There's no infinite recursion, only some level of finite recursive
simulation.
>
PO gets confused, because his SHD HHH simply /doesn't/ simulate DD to
completion. It aborts, and then decides non-halting. That's the
reverse of what you said in the first paragraph. So your thread title
is misleading - PO is actually *incorrect*. I've corrected the title
to avoid confusion.
>
No, halting the simulation is NOT THE SAME as a halting result of
HALTING for what is being simulated. I have changed the subject title
back, you jackass.
>
Where did I say it was the same? /YOU/ said above that PO's SHD should
decide *as if* the simulation was run to completion. [your
highlighting]. If DD is simulated to completion it halts,
so by your logic his SHD should decide halting. Instead it decides
neverhalts.
>
No, if an IDEAL simulation runs to completion it NEVER completes as the
recursion is INFINITE however a practical simulator has finite resources
(and a valid decider must decide in finite time) so cannot run forever so
instead we abort the simulation early if we detect infinite recursion with
a correct halting result of NON-HALTING. This is in accordance with
Flibble's Law.
>
/Flibble
>
>
As I said above, the recursion in the case of PO's DD is NOT INFINITE.
void DDD()
{
HHH(DDD);
return;
}
Then show how *DDD SIMULATED BY HHH* halts.

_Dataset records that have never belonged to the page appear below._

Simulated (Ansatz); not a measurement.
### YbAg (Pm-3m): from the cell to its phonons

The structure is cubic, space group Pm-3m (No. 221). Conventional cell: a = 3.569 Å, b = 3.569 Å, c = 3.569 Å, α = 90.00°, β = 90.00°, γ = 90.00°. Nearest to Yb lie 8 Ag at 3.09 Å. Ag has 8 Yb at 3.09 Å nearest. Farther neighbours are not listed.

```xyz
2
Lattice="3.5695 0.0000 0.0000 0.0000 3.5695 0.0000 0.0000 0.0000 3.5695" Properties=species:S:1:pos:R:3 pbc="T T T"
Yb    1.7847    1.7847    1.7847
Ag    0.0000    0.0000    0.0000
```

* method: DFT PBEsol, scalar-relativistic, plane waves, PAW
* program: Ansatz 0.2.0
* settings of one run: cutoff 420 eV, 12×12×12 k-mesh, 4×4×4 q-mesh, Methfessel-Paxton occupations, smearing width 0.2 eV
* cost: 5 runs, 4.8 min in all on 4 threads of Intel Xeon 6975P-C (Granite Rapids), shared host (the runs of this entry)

*Its like you don't even know what recursion is*
The simulation of DDD by HHH1, includes the call from DDD to HHH, which simulates DDD. You claim that this simulation of DDD by HHH is a correct simulation and the simulation by HHH1 shows that the simulation of DDD by HHH halts.
Why dreaming of an infinite recursion, when your code includes code to abort? The infinite recursion is only in your dreams. In the actual code, there is no infinite recursion. Of course, it is not correct to abort the halting code, but this abort is also the reason why the input specifies a halting program.
It has been proven that no correct code is possible, why do you keep asking for a correction. Is 'does not exist' over your head?